File a New Issue with any questions, suggestions, comments, or feedback.
The Common Fund Data Ecosystem (CFDE) is an effort to bring together knowledge across Common Fund programs into a cohesive resource. The Integration and Coordination Center (ICC) is a center within the CFDE responsible for, among other things, reporting on the impact and influence of the CFDE.
This repository is a place to:
- View a high-level dashboard of Common Fund and CFDE activities (e.g. projects over time, dollars awarded, # of publications produced, etc.).
- Ensure your project is fully included in the dashboard by aligning with our ingest process.
- Maintain code used to coordinate the above.
You can view the information as a live dashboard webapp or as separate PDF reports.
Current maintainers and team members:
- Casey Greene - Evaluation Core Lead
- Sean Davis - Evaluation Core Lead
- Vincent Rubinetti (@vincerubinetti) - Software developer
We gather most details about Common Fund projects automatically from NIH systems, but there are some pieces of info that require manual actions to be integrated. If you would like your project to be included in the dashboard to the fullest extent, please follow the instructions in the sections below as applicable. We've tried to make this process as easy and automated as possible.
Once you've made a submission (and once your project is in NIH systems), your project should appear here the next time our ingest process runs. We try to run the ingest process regularly and frequently, but if you'd like your project to show up faster or are otherwise having issues, please contact us.
Repositories ("repos") are places for storing, tracking changes to, and collaborating on software.
Currently, we only take submissions of software kept in public GitHub.com repos. Private repos and other platforms such as GitLab aren't supported yet.
- Find all GitHub repos that are associated with your project.
- If you're unsure where to find these, ask members of your project about any software that was written in support of it, and where the code for the software resides.
- "Tag" each repo with the project.
- See GitHub's instructions for tagging repos for reference.
- On the main page of the repo, click on the gear ⚙ next to "About".
- Under "Topics", type in your core project number†, e.g.
U54OD036472
(case-insensitive).
This repository itself has been tagged with its core project number, so use it as a reference.

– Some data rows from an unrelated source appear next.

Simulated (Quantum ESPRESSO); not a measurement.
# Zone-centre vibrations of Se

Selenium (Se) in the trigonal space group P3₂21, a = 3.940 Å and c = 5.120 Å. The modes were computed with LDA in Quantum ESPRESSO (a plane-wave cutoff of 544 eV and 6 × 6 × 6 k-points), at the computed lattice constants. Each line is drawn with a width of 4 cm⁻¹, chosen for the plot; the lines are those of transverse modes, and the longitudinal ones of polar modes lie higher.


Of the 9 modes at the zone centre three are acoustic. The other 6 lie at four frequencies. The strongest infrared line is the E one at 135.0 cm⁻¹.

† Do not confuse this with a (sub) "project" number, which is longer, e.g. 1U54OD036472-01
.
Analytics are services that monitor traffic (number of visits over time, number of unique visitors, visitor demographics, etc.) on publicly accessible webpages.
Currently, we only take submissions of webpages using Google Analytics. Other analytics services may supported in the future.
- Find all Google Analytics properties that are associated with your project.
- If you're unsure where to find these, ask members of your project about any webpages related to it, and if anyone set up analytics for them.
- Allow us access to each property.
- Go to the Google Analytics dashboard and make sure you are on the right property.
- Find "Property Access Management" from the main search bar (or the "Admin" side menu).
- Add a new user with the email
[email protected]
, uncheck "Notify by email", and select the "Viewer" role.
- "Tag" each property so we can associate it with a particular project.
- Find "Key Events" from the "Admin" side menu,under "Data Display".
- Create a new key event with the name
cfde_XXX
(case-insensitive), where XXX is the core project number, e.g.cfde_R03OD034502
.
- Linux or MacOS system
- Node v22+
- Bun (for package management only, as faster/smaller replacement for Yarn)
The automated steps in this repo are roughly as follows:
- Ingest
- Get raw data from an external resource, either by scraping an HTML page, downloading and parsing a PDF or CSV, or making a request to an API.
- Save raw data exactly as-is for provenance and caching.
- Collate most important information from raw data into common high-level output data format suited to making desired dashboard pages and PDF reports.
- Repeat previous steps in order of dependency (e.g. opportunity number -> grant numbers) until all needed info is gathered.
- Print
- Run dashboard webapp.
- Import output data from ingest, and do some minimal final processing (e.g. combine journal info with each publication listing).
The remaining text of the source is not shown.